A wave of French luxury on a Ponant cruise (2024)

A wave of French luxury on a Ponant cruise (1)

So we were expecting Gallic flair from this top-ranked cruise line and were not disappointed; the gentle background murmur of French accents added a certain je ne sais quoi as we were welcomed aboard in Dunedin by staff in chic uniforms and whisked through elegant surroundings to our suite.

This was compact but stylish, with a pillow menu and Diptyque toiletries in the bathroom — all sustainably packaged in line with the Ponant ethos. There was a small, but very full frigo-bar and a Nespresso machine, which was given a good workout.

A large balcony meant plenty of opportunity for drinks en plein air and a huge TV screen in front of which we could relax — a calming replay reel of dolphins frolicking to ambient music was a particularly European touch.

READ MORE: Christchurch to Antarctica on Ponant’s Le Commandant Charcot cruise ship

PETITE FRANCE

Our first stop was in Akaroa, aptly, given the French flavour of the cruise. Le Laperouse sailed slowly into the harbour, allowing plenty of time to enjoy the beau paysage of the old volcanic crater, with commentary from the onboard experts — and to spot a pod of curious Hector’s dolphins.

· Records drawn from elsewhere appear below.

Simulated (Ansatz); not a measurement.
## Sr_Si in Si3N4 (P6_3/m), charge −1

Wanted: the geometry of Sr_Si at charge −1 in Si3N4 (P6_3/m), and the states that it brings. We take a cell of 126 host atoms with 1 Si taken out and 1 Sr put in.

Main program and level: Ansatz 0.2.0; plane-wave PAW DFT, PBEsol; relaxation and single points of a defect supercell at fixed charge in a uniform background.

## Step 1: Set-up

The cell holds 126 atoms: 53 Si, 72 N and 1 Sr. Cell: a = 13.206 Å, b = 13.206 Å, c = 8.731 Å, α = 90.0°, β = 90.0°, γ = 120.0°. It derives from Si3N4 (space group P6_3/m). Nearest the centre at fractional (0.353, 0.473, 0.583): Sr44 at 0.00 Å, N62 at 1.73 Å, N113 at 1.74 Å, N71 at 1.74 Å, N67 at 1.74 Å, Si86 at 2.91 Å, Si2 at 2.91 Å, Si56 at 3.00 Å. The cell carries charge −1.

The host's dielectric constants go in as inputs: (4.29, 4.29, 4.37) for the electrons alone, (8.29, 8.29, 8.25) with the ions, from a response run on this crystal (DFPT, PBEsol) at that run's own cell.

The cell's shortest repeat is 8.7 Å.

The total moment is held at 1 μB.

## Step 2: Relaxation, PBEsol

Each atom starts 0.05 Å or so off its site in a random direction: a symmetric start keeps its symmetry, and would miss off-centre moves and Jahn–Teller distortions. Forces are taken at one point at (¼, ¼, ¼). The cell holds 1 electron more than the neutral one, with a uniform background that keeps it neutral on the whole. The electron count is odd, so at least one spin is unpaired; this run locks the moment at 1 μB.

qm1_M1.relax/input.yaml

Though most guests had opted to take a catamaran cruise of the harbour, the sun was shining so it was pleasant to stroll the town’s pretty streets, and catch the Zodiac back in time for another of the ship’s charming traditions: “tea time”.

Each day the chef patissier prepared a selection of themed treats to enjoy, often French — macarons, choux, crepes — but on this voyage he gave a nod to New Zealand, so pavlova also featured. And everything tastes better with Champagne.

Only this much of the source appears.